Diversity is about empowering people. It makes an organisation effective by capitalising on all the strengths of each employee. It is not the Employment Equity Opportunities or Affirmative Action. These are laws and policies. While on the other hand, diversity is trying to understand, valuing and using differences in every person.
Simply enforcing government regulations will not get you to be the best. To obtain that competitive edge you need to create work teams by using the full potential of every individual. Teams are much more than a group. A group is a collection of individuals where each person is working towards his or her own goal, while a team is a collection of individuals working towards a common team goal or vision. This helps to create a synergy effect with teams… that is one plus one equals more than one. An individual, acting alone, can accomplish much; but a group of people acting together in a unified force can accomplish great wonders. This is because team members understand each other and support each other. Their main goal is to see the team accomplish its mission. Personal agendas do not get in the way of team agendas. Personal agendas are a huge waste upon an organisation’s resources because they do not support its goals. By using the synergy effect of teams you create a competitive advantage over other organisations that are using people acting alone. You are getting more for your efforts!
If team members do not accept others for what they are, they will not be able to use the abilities of others to fill in their weak areas. Hence, the team effort will fail. Their only goal becomes the ones on their personal agendas … to make them as an individual look good while ignoring the needs of the team and the organisation.
Embracing diversity is the first item for a leader to consider in building effective teams. Every team building theory states that to build a great team, there must be a diverse group of people on the team, that is, you must avoid choosing people who are only like you.
Diversity is what builds a team … a team will not be built if every member of the team does not embrace diversity.
Our bias and prejudice are deeply rooted within us. From the moment we are born, we learn about our environment, the world, and ourselves. Families, friends, peers, books, teachers, idols and others influence us on what is right and what is wrong. These early learnings are deeply rooted within us and shape our perceptions about how we view things and how we respond to them. What we learn and experience gives us our subjective point of view known as bias. Our biases serve as filtering devices that allow us to make sense of new information and experiences based on what we already know.
Many of our biases are good as they allow us to assume that something is true without proof. Otherwise, we would have to start learning anew on everything that we do. But, if we allow our bias to shade our perceptions of what people are capable of, then the bias is harmful. We start prejudging others on what we think that they cannot do. When people communicate, they also use these biases or filters. For example, if you know a person as a heavy drinker and the person tells you he was in a fight last night, then you may draw the picture of the person in a bar-room brawl.
On the other hand, if you know the person as a boxer and he told you the same thing, then you would probably visualise the person in the boxing ring. Where these biases become destructive is when we prejudge others.

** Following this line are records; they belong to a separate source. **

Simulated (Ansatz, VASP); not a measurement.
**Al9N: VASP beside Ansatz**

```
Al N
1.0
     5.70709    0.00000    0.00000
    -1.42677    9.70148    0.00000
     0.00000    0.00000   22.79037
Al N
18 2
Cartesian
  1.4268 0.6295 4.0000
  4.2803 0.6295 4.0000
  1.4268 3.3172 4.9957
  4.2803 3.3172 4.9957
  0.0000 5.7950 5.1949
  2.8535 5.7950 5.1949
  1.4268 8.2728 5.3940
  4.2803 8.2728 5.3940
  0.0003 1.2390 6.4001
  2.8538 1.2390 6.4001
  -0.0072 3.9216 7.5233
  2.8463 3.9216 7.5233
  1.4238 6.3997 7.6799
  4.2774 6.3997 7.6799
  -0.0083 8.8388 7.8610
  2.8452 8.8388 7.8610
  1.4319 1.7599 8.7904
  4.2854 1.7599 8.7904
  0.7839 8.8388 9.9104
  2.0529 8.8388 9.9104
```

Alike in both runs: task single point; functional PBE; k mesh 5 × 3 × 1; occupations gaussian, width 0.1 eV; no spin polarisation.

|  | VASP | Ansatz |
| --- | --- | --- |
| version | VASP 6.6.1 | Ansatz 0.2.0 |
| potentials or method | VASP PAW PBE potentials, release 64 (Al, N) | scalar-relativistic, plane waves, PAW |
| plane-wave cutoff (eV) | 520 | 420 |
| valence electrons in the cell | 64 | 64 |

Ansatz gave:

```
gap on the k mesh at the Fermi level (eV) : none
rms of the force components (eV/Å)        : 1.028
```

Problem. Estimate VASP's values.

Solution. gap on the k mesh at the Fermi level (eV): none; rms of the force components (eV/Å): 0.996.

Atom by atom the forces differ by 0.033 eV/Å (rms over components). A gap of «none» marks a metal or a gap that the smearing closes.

Simply giving a class on diversity will not erase these biases. Indeed, even the best training will not erase most of these deeply rooted beliefs. Training can only help us to become aware of them so that we can make a conscious effort to change.
Embracing diversity is more than tolerating people who are different. It means actively welcoming and involving them. Developing an atmosphere in which it is safe for all employees to be different, asking for help if needed, etc. People should not be viewed as weak if they ask for help. This is what helps to build great teams – joining weakness with strengths to get the goal accomplished.
Actively seeking information from people from a variety of backgrounds and cultures. Also, including everyone on the problem solving and decision-making process.
Including people who are different from you in informal gatherings such as lunch, coffee breaks and spur of the moment meetings. Creating a team spirit in which every member feels a part of.
Click here to view a video that explains the The Importance of Diversity In The Workplace
Diversity is not only black and white, male and female, homosexual and heterosexual, Jew and Christian, young and old etc.; but the diversity of every individual, slow learner and fast learner, introvert and extrovert, controlling type and people type, scholar and sports –person, liberal and conservative, etc. Although it includes gender and racial differences, it goes beyond that to touch on the fabric of our everyday lives.
This is what leaders need to focus on … helping people to realise that it takes a wide variety of people to become the best and that they need to have the ability to be able to rely on everyone in their team, no matter how different another person may be. An organisation needs controllers, thinkers, dreamers, doers, strategisers, analysers, organisers and team builders to reach the goals that make an organisation the best.
Organisations need an extremely diverse group of people on each and every team. Most organisations picture diversity in very limited terms. The essence of diversity should NOT be to picture diversity as race, religion, sex, age; but to picture it as the uniqueness that is built into every individual. Only by accepting the uniqueness of others, will people want to help the team as a whole to succeed.
How we tend to categorise people:
It is these characteristics and experiences that make a worker unique. Diversity occurs when we see all these unique characteristics and realise that workers are more valuable because of their differences.